As the platforms and number of participants grew, the thresholds stayed the same, leaving many participants mostly in the dark about their tax obligations.

Voluntary reporting was always an option for the platforms, but they ran into a dilemma in offering it — if one platform provided reports voluntarily and another, similar one didn’t, would participants switch to avoid the reporting? Probably some would have, making individual platforms reluctant to start voluntary reporting. 

Increased information reporting promotes the accuracy of income reporting generally, which should lead to an increase in tax compliance. The revenue this provision is estimated to raise is the chief reason that it was included in the American Rescue Plan.

The Joint Committee on Taxation estimated that it will raise $1.1 billion in 2023 and a total of $8.4 billion between 2021 and 2031. 

Underreporting of self-employment tax is a substantial part of the tax gap, the difference between what taxpayers owe and what they timely pay, and the IRS estimated that between 2008 and 2010, the self-employment portion was $69 billion, or 15% of the entire $458 billion gap. Between 2011 and 2013, the IRS estimated that the self-employment tax portion was $51 billion, or almost 12% of the $441 billion gap. 

The chief driver of that part of the gap appears to be lack of knowledge about filing requirements, and the new reporting requirement should help educate taxpayers about their obligations.

In a survey of members of the National Association for the Self-Employed who participated in on-demand work platforms in 2016, Caroline Bruckner of American University sought to assess the tax compliance challenges of self-selected, self-employed small business owners.

Bruckner found widespread confusion about specific tax obligations and the recordkeeping necessary to meet tax obligations, and more than 60% of respondents didn’t receive any Form 1099 on their platform income.

“The current state of play is one of unnecessary burden, potential audit and penalty exposure for on-demand platform economy players. We can do better,” she wrote. 

Lowering the threshold to $600 will cast a much wider net because many participants finding on-demand work or making sales on digital platforms make less than $500 per month and are under the $20,000-per-year threshold. The taxpayers who are most likely to be affected by the change appear to generally be using the platforms to supplement other wage income, particularly during periods of employment instability.

The JPMorgan Chase Institute studied payments from 128 online platforms to 2.3 million participants on those platforms between 2012 and 2018, and found that households seem to turn to online platforms as a form of supplementary income when their payroll incomes are disrupted.

A coalition of business groups and companies, including the U.S. Chamber of Commerce and Etsy, wrote a letter to Congress in response to the reporting requirement proposal, arguing that “in a year in which small business owners and entrepreneurs are dealing with a myriad of challenges, making this change would place a burden on small business owners and entrepreneurs and further complicate an already challenging tax season.” 

In the long run, the increased reporting and likely increase in tax payments may be a boon to some taxpayers who were out of compliance. Self-employed taxpayers who don’t pay self-employment taxes could be compromising the Social Security benefits they may be eligible for in the future. 

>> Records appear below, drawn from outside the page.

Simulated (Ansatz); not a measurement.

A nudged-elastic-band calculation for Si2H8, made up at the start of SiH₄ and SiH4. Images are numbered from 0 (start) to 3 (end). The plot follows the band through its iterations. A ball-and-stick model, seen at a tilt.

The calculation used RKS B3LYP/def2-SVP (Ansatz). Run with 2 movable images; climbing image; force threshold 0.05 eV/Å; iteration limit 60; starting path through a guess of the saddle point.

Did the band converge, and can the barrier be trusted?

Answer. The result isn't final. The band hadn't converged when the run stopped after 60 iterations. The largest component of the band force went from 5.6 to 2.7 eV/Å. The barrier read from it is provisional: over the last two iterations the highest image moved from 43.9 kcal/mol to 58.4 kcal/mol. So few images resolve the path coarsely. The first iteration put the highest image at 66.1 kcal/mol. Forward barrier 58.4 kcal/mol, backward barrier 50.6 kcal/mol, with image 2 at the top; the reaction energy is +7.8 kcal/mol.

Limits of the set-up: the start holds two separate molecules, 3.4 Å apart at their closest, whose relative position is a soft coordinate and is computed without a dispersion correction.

When information reporting begins for platform participants who were out of compliance with their tax obligations, they will likely start reporting more business expenses to offset that income as well, so the next piece of the puzzle for platform-based work will require a renewed emphasis on education on how to properly take those deductions.

Once information reporting is fully in place under the new law, the administrative focus can be expected to shift to ensuring that taxpayers’ claims of expenses are accurate.